BLEED FOR THIS (Ben Younger). 117 minutes. Opens Friday (November 18). See listing. Rating: NN


As played by Miles Teller, Vinny Paz has a cocksure vibe. So does the movie Bleed For This. Paz is a fighter who refuses to accept defeat, his detachment from reality being just what he needs to mount an against-all-odds comeback. The movie, on the other hand, just refuses to accept how played out the boxing genre is. It dives headfirst into clichés and never recovers.

Paz was the Rhode Island boxer who had to relinquish his junior middleweight title in the early 90s after breaking his neck in a car accident. Doctors said he’d never walk again, but we all know that won’t be the case. Paz recovered to claim another title in the ring.

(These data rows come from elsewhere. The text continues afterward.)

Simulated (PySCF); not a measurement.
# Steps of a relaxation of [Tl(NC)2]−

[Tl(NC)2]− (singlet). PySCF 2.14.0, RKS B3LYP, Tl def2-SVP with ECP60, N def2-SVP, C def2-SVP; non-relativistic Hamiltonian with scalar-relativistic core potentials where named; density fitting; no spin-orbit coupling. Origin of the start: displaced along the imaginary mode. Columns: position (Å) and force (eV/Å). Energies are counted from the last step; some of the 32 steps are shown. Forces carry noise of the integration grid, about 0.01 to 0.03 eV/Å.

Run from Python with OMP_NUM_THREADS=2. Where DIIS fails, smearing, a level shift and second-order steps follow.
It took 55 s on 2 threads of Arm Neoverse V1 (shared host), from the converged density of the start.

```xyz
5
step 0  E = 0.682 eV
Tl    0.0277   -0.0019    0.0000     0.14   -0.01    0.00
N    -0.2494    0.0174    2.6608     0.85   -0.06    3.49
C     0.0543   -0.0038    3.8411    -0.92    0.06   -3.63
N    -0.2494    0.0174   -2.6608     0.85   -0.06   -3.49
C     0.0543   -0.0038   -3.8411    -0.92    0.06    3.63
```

The halo brace he has to sport for six months and some stomach-turning surgical procedures are about the only thing that distinguishes this comeback story from countless other obvious influences, from Martin Scorsese’s Raging Bull to David O. Russell’s The Fighter.

Yes, Paz’s story is unique, and you have to admire the insistence in telling it, but Bleed For This can’t help but follow the emotional beats that filmmakers, for better and worse, have stuck to in the past.

As Paz, Teller is slight, both physically and emotionally. He has the moves, grunts and cold stares just right, but the character’s can’t-knock-me-down intensity often feels undermined by the actor’s glib, wisecracker charm.